Associate Professor
History
J. Patrick Mullins is a cultural and intellectual historian of the anglophone Atlantic World, focusing on America and England over the long eighteenth century. His work concentrates on the ways in which memories of past wars and revolutions help to inspire future wars and revolutions through the media of visual, material, print, and performative culture.
Dr. Mullins is Marquette’s Public History Director, advising the graduate and undergraduate Minor in Public History and coordinating the History Internship Program. A practicing public historian, he volunteers as the Exhibit Research Director for the Ray Bradbury Experience Museum and serves as project manager for his students’ work on museum exhibits, documentary films, historic preservation research, and websites in collaboration with museums, historical societies, and other community partners.
Education
Ph.D., University of Kentucky, 2005
Courses Taught
Dr. Mullins teaches regularly seminars on the Early Modern Atlantic World, Public History, and Applied History, as well as undergraduate and graduate courses on cultural memory of war and revolution in America and Britain during the long eighteenth century.
Research Interests
Dr. Mullins has wide ranging scholarly interests, but his research focuses on the cultural and intellectual origins of the American Revolution in America and England, 1745-1776.
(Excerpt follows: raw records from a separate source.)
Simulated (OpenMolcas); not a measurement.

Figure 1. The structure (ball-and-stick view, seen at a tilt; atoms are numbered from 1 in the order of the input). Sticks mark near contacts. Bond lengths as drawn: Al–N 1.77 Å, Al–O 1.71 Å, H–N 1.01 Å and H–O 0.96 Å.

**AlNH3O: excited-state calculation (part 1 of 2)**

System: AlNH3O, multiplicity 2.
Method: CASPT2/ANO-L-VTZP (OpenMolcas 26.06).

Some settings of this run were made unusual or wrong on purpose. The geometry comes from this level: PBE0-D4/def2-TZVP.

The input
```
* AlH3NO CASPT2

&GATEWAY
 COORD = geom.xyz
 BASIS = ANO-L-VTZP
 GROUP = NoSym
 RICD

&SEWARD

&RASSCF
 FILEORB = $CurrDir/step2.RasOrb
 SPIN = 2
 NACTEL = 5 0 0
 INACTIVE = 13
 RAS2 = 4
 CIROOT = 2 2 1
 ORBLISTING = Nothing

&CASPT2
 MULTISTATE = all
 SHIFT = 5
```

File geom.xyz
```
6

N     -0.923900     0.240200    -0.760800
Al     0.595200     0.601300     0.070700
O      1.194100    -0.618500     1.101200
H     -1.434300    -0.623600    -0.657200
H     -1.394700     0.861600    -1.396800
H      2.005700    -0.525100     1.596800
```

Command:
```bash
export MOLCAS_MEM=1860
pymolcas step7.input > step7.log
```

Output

His first book, Father of Liberty: Jonathan Mayhew and the Principles of the American Revolution (University Press of Kansas, 2017), is the first in-depth examination of the political thought and activism of Boston Congregational clergyman Jonathan Mayhew (1720-1766). It provides a case-study in the role of New England clergy in promoting pro-resistance political culture through sermons and pamphlets in the decades before the Revolutionary War.
His second monograph (in progress) is called Killing Kings in America: Violence, Art, and Memory in the Transatlantic American Revolution. A study of the cultural origins of the Revolution, it focuses on the ways in which Americans and Britons advocated resistance or obedience to royal authority through memorialization of England’s seventeenth-century civil war, regicide, and commonwealth.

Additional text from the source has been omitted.